Organizers with the Cop City Vote campaign announced this week they gathered 80,000 signatures, passing their original goal. Now with an extended deadline they are looking to collect 100,000 signatures by Aug. 21.

The Associated Press reported in July that attorneys for the city of Atlanta argued in a court filing that the ongoing petition drive to halt the construction of the proposed police and firefighter training center southeast of downtown Atlanta is "futile" and "invalid" and sought to prevent the proposed referendum from appearing on November's ballot.

Since that time, activists with the "Stop Cop City" movement have been trying to gathering thousands of signatures to force a referendum.

Mary Hooks is an Atlanta activist working with the national Movement 4 Black Lives. Recently, she has been working as part of the tactical team organizing canvassers for the Cop City Vote campaign. She said despite the challenges of the referendum system, they will succeed.

"The requirements of who can sign and or who can't sign, I mean, it has made it a challenge,” Hooks said of the rules surrounding the petition. “We are not above a challenge. You know, we're here for it because we know that our people, our communities, our environment are worth the sacrifice and worth the struggle.”

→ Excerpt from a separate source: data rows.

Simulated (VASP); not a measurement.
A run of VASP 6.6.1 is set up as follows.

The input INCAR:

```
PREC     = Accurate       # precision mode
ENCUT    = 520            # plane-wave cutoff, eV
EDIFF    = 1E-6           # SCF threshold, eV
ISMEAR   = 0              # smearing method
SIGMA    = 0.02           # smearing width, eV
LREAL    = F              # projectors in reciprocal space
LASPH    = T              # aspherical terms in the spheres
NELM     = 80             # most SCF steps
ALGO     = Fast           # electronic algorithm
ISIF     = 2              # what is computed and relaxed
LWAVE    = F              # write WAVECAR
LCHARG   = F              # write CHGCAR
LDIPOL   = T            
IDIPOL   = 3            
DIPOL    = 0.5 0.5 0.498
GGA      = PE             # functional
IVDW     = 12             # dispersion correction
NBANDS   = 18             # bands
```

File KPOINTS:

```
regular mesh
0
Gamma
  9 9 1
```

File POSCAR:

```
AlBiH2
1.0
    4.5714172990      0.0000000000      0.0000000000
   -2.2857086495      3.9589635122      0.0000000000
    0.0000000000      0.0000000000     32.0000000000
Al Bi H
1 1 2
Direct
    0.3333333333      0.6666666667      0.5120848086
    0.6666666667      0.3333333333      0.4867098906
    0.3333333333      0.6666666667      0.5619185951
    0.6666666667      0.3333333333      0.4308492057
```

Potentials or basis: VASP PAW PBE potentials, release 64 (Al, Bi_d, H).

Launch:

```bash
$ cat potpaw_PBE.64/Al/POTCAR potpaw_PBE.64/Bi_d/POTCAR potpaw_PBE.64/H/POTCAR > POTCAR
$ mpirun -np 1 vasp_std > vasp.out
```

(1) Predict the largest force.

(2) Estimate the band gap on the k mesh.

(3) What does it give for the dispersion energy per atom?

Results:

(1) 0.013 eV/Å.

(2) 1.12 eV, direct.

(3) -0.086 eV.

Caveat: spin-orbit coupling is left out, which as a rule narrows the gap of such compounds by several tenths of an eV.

Georgia law requires just over 58,000 signatures to get the measure on the ballot, but organizers are gathering more in case of any new challenges by the City of Atlanta. National organizations like the Center for Popular Democracy are supporting the campaign through local affiliate and partners such as CASA, an immigrant organization and the Black Male Initiative, and activist group.

Michelle Sanchez usually works with CASA on voter engagement. Now she’s canvassing in Latino communities where she said they’re fighting misinformation.

“I heard that it doesn't even matter if I do sign, because the mayor said it doesn't [matter],” Sanchez said. “And so having to, you know, let them know that it absolutely does matter, because if we are able to get this on the ballot, then voters will be the ones who decide where their money is being used.”

Atlanta Mayor Andre Dickens said during a July 5 press conference he did not personally believe the referendum would succeed. John Taylor with the Black Male Initiative said opposition from the city has created an interesting situation.

“The progressive movement in Atlanta worked very hard to put leadership in place that will reflect our views and values,” he said. “And then to now be in a position where we have to fight to get a referendum on a ballot so that we can let residents of the city of Atlanta decide about a situation — it's disheartening, to say the least.”

A federal judge ruled last month that the city of Atlanta imposed unfair restrictions on signature collecting by requiring canvassers also be residents. That decision restarted the timeline, giving referendum canvas teams another 60 days to collect signatures. Mary Hooks said the momentum from the Cop City Vote campaign doesn’t stop this year; it will impact city leaders in the next election.

“They should be very, very worried about 2025, and if they will remain as representatives, because at this point they have not shown that they actually want to represent a people,” she said.

After the Aug. 21 deadline, the city clerk has 50 days to verify the signatures. Oct. 15 is the last day City Council can add measures to the ballot. If verification is complete before that date, a vote could come in November; if not, the measure could happen in March.